This application of ours register for the ConfD call points.
Currently we are observing an issue after 2+ days of usage, We are seeing below error in devel.log.
23-Feb-2021::19:23:15.601 nbiservice-854db99b8b-lc8ks confd[9]: - ConfD started vsn: 7.3.2
26-Feb-2021::05:14:03.052 nbiservice-854db99b8b-lc8ks confd[9]: - Daemon nbi_service died
After this, our call backs are not working. We have checked application state, its up and running. we also do not see any communication between application and ConfD in the time frame where error had occured.
Could you please help me understand what could be the reason for this?
You get that “Daemon nbi_service died” when the data provider/external database daemon closed its control socket. I,e, the socket that is used for the “init” and “finish” transaction callbacks.
You should have something like this in your Java code:
// create new control socket
Socket ctrlSocket = new Socket("10.9.8.7", Conf.PORT);
// init and connect control socket
Dp dp = new Dp("nbi_service", ctrlSocket);
// register the stats callbacks
dp.registerAnnotatedCallbacks(new myTrans());
...
dp.registerDone();
// read input from the control socket
try {
while (true) dp.read();
} catch (Exception e) {
System.out.println("ConfD terminated");
}
So if you closed the above socket from your application or for example the TCP connection terminated, you will see that “Daemon nbi_service died” log entry in the developer log when ConfD is made aware that the control socket closed.
If the TCP connection closed for some reason (e.g. a timeout), your Java application should notice that too, and for example re-establish the connection.
What does your developer log (preferably with developerLogLevel set to trace) and application log (see log4j2.xml preferably at least “info” level) say?
We have only one thread doing this. Our observation is, this problem comes after 2 days of longevity (Mostly no requests sent over this channel). Is there any API to know health of DataProvider object?
If the socket was closed by the peer, as you can see in the ConfInternal.java file, the socket.getInputStream().read() will return -1 and an exception will be thrown to your dp.read() function
The Java application API source code is available in $CONFD_DIR/java/jar/conf-api-src-$CONFD_VERSION.jar (use jar xvf conf-api-src-$CONFD_VERSION.jar top inflate).
See further for example here: https://stackoverflow.com/questions/10240694/java-socket-api-how-to-tell-if-a-connection-has-been-closed
dp.read is a blocking call. It doesn’t return untill there is some request on the call back. If there is a request on the call back, we see current dp.read returns and next dp.read starts. What is the behaviour of dp.read if there is no request on the call back for 2+ days?
See my previous answer where I provided a pointer to the ConfD Java API source code and a link with info on how to check a Linux socket for status.

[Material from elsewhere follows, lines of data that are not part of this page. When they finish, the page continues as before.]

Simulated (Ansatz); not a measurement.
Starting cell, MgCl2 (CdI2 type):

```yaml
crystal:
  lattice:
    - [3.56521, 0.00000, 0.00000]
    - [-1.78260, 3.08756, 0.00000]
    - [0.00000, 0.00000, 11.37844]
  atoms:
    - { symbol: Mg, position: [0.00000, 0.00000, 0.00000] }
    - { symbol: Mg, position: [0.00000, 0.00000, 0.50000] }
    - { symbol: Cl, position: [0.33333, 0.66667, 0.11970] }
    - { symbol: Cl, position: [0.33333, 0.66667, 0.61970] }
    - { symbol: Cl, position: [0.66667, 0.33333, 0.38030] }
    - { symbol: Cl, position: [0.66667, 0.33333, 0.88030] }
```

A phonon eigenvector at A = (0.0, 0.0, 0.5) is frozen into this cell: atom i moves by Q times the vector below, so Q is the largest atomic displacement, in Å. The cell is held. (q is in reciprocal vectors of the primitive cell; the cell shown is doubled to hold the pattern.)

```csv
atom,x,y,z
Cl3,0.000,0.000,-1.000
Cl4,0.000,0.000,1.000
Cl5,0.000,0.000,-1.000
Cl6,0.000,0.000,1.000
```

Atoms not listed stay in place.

As I wrote, the Java API used from your application use the Linux call socket.getInputStream().read() to read from the socket, and expect the Linux socket to return -1 if the peer, here the ConfD daemon close the socket or if there is for example a TCP socket timeout. As you describe your issue, your Linux socket does not detect any problem with the connection. The problem is the Linux socket, not the ConfD Java API. See for example the link I provided.